INNOVIA Films has officially opened a new production line that will manufacture the material for the Bank of England’s first polymer bank notes. 

The Bank’s chief cashier, Victoria Cleland, unveiled a plaque at Innovia’s Wigton factory on Friday to mark the occasion. 

The company has spent £15m setting up the new line, which uses its unique ‘bubble’ process to make a polymer film known as Clarity C. 

This will be coated at a purpose-built opacification plant, also at Wigton, before being sent for printing at a De La Rue’s high-security bank note press in Essex. 

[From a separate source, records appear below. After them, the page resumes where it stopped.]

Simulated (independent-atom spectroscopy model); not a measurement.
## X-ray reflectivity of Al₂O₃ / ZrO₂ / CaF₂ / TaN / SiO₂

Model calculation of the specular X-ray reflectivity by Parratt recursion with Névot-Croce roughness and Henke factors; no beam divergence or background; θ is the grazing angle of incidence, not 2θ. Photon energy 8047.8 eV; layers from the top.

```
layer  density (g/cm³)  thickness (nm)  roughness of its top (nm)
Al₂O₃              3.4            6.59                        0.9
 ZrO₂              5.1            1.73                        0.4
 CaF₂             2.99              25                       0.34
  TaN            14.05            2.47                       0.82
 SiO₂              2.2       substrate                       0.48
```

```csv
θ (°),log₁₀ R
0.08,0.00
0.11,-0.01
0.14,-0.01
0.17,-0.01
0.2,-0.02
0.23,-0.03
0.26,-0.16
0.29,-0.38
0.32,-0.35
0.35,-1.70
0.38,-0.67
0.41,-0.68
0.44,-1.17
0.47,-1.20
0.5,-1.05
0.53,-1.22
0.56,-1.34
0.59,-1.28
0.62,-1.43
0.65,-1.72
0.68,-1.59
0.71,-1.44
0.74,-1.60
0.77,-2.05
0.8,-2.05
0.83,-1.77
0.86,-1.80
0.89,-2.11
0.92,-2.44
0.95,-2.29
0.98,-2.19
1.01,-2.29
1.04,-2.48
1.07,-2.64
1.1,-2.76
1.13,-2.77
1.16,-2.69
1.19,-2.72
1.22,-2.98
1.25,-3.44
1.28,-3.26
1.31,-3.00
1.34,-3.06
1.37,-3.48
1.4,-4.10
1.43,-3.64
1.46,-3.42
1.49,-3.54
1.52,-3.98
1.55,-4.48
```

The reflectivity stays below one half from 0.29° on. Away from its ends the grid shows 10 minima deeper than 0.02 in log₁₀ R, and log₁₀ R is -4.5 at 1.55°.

Overall, Innovia has invested £40m and is creating 80 jobs.

Wigton will produce the material for 2bn £5 and £10 bank notes over the next five years. 

The £5 note, featuring Winston Churchill, enters circulation next autumn followed by a £10 note depicting Jane Austen in 2017.

The Bank chose Innovia Security as supplier because the company is the world leader in this technology, supplying its Guardian substrate to 24 countries. 

Mark Robertshaw, chief executive of Innovia Group, said: “More than 45bn polymer bank notes have been issued globally and 99.9 per cent of them are on Guardian. 

“Guardian has been shown to dramatically reduce the level of counterfeits and it lasts three to five times longer than paper. 

“It’s clean, waterproof and recyclable, so it’s a green product.” 

He added: “The film itself, Clarity C, is manufactured by our films division only for bank notes. 

"It only goes into our Guardian bank notes.” 

Because the notes last longer, the move to polymer should save the Bank of England £10m a year. 

Each note will incorporate one or more transparent windows to make them harder to counterfeit. 

And a hand-held device, the Verus, can check if the polymer is Innovia’s Clarity C, instantly identifying forgeries printed on any other polymer. 

Ms Cleland said: “Counterfeiters have been a challenge to the Bank for centuries. 

“Today’s bank notes have intricate designs and more and more security features but we are still striving for improvement. 

“We decided in 2013 that the best way of achieving this was to move to polymer. 

“We had a three-year research and development programme, talked to other central banks and we held a consultation speaking to members of the public and industry. 

“There was overwhelming support from the public – 87 per cent of those that gave feedback were in favour of the move to polymer.” 

Ms Cleland toured the Innovia site and saw the opacification plant, built by Story Construction, which is being commissioned. 

She added: “I’ve met the incredibly enthusiastic staff and seeing everything in action really brings it to life.”